Tuesday, February 28, 2012

My Week of Being Still...ish

I didn't expect to master being still before the Lord in one week; this will be a discipline I'll need to work on daily. There was one night that stood out to me last week among all the others. I was trying to get to sleep and thinking about all the wedding stuff that needed to be done. This list often seems endless but before I completely spiraled out in full blown panic I tried to be still. I tried to think outside of myself, this is one event, not to say it isn't important, because it is. However, there are other events and bigger problems. I tried to think of all the interactions of all 6 billion people in this world. Then I thought about how God knows each and every one of us intimately and was just blown away.

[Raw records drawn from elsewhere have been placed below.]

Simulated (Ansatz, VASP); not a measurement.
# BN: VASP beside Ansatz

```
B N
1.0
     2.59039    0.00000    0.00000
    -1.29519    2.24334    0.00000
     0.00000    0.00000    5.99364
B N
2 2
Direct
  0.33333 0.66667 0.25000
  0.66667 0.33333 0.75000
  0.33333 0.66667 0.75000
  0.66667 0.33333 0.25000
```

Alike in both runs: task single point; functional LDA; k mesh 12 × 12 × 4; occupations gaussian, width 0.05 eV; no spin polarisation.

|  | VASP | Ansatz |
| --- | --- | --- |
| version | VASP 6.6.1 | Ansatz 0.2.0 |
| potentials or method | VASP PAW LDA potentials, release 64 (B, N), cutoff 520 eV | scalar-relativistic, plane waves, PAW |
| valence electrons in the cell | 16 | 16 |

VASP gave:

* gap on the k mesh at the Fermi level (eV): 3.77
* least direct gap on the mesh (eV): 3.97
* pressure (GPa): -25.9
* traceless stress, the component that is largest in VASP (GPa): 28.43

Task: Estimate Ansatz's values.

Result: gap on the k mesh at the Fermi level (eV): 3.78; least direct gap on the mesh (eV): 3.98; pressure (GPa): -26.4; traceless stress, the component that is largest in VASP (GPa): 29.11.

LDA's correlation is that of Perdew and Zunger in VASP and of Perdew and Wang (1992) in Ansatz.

Now, I majored in psychology in undergrad because I wanted to know why. We try not to ask why in counseling because it can sometimes feel as if we're blaming the person so we ask how and what. For some reason I don't often find myself asking these questions of God, which is a major blessing. Of course I have my moments of unbelief and I pray through those. I read about the sun not setting on Jericho and God opening the sky to speak at Jesus' baptism and I have such a hard time picturing it but I rest assured that it happened. I love trying to picture these events and stretching my imagination. I try to picture the creatures who appeared to Ezekiel and I find it so difficult! Our Lord is amazing and beyond our imagination. I'm going to spend my life trying to learn more and will still not fully understand Him.

This week for Lent I'm going to focus on again being still but also James 1:19 "My dear brothers, take note of this: Everyone should be quick to listen, slow to speak, and slow to become angry." I find myself often focusing on what I am going to say instead of what another person is telling me. I think this leads to poor understanding and miscommunication. I can't answer well if I haven't listened well. Listening is going to be an important skill both in my personal life and professional life as a counselor. So I plan to work on slowing down this week and really paying attention to what other's are saying before I plan my response.